Friday, September 5, 2008

Very glad that it is Friday. Despite it only being a four-day work-week, it seemed to drag on. Took a nap when I got home from work yesterday. Mom came down and we went to Olive Garden, despite my better judgement. I think Mom was trying to cheer me up by suggesting it, so I aquiesced. I already fucked up for the week, although I ended up only getting a very small bowl of penne with marinara and ate mostly salad. Had one breadstick, which I know I could have done without, but, eh. I know what needs to be done, I'm just having trouble making it happen. I know everybody says I looked unhealthy and all when I lost the weight, but I felt really good about myself, I really liked the way I looked for the first time. I do know that I lost rather a lot of my bottom, shall we say, which I would prefer to retain, but just everything adjacent and below. Also, I know that I really need to stop takling about it around Nick, that and the other thing, since I know that I will dive him away eventually if I keep on about it, especially since he has been so emphatic that I am not fat, and that he has no complaints. On the other front, he has said things like not letting anything happen to me. I am very grateful for both of these things, and I know that I need to stop harping on it. I learned a lesson with that sort of thing with Rob.

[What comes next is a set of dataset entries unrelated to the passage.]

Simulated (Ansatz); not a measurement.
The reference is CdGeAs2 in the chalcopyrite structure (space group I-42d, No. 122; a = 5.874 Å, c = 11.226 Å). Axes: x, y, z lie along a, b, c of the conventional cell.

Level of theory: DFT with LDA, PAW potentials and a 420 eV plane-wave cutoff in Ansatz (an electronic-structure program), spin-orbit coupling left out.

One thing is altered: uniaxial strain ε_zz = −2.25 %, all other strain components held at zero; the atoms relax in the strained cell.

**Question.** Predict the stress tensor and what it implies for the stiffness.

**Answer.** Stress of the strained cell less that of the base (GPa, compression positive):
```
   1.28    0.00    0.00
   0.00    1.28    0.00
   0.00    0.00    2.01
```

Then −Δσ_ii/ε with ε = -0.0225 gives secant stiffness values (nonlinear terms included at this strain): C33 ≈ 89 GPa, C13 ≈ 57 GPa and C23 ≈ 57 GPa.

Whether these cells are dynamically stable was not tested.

We went to The Wind-up last night. Nick looked terribly, terribly good--- white oxford, black tie, with the new pin-striped vest, and of course, the fedora. Looked like something out of a gangster picture, or film noir. I really wish I'd know when he was going to wear something like that so I could get a little more dressed up myself. Eh, next time. Wind-up was fun. Didn't run into anybody, but that was alright. Despite eating salad, pasta, and a breadstick, on my second drink (which Russell says he is calling the "Die T.V.", because he writes it out "diet v- for vodka.), started feeling it, had a cig, but because it was my first one for the day (ended up on having two for the day), I got a buzz from that, which in turn made me feel really drunk, and of course when I got back in, Russell had another "DieTV" waiting for me. I drank some water and then was able to finish it and be alright, since it was early still. Nick insisted on our stopping at Subway on the way home. When we got back, before he left, Nick said something again about living there with me and Carmin, and that he'd help with rent, and I really didn't want to get into anything about it. While I love that he would want to do that, and I love his company so much, I know from experience now how it changes a relationship (and with Rob and I, we moved in together after dating nearly two years. I don't know now whether it was too soon or too long or what.), and I wouldn't want it to have any negative affect on this. He said, "You wouldn't want me around all the time?" and I said no, that I love every minute I get to spend with him, and he is welcome to be there anytime he wants, I just hesitate with the making things official aspect of it. I want to make that clear without upsetting him. I want him to know my reasoning.

Anyways, when he was leaving we said it, and he said that I don't always have to whisper it. I didn't realise that I did, it just comes out the way it comes out, very hearfelt, which it is, so the next time he said it, I said it louder, and he said, "There, that's better." There is supposed to be a party at the Franklin Estate tonight, so I hope it does not rain. I will be glad to get out of here and hopefully get my laundry done, and see Nick later.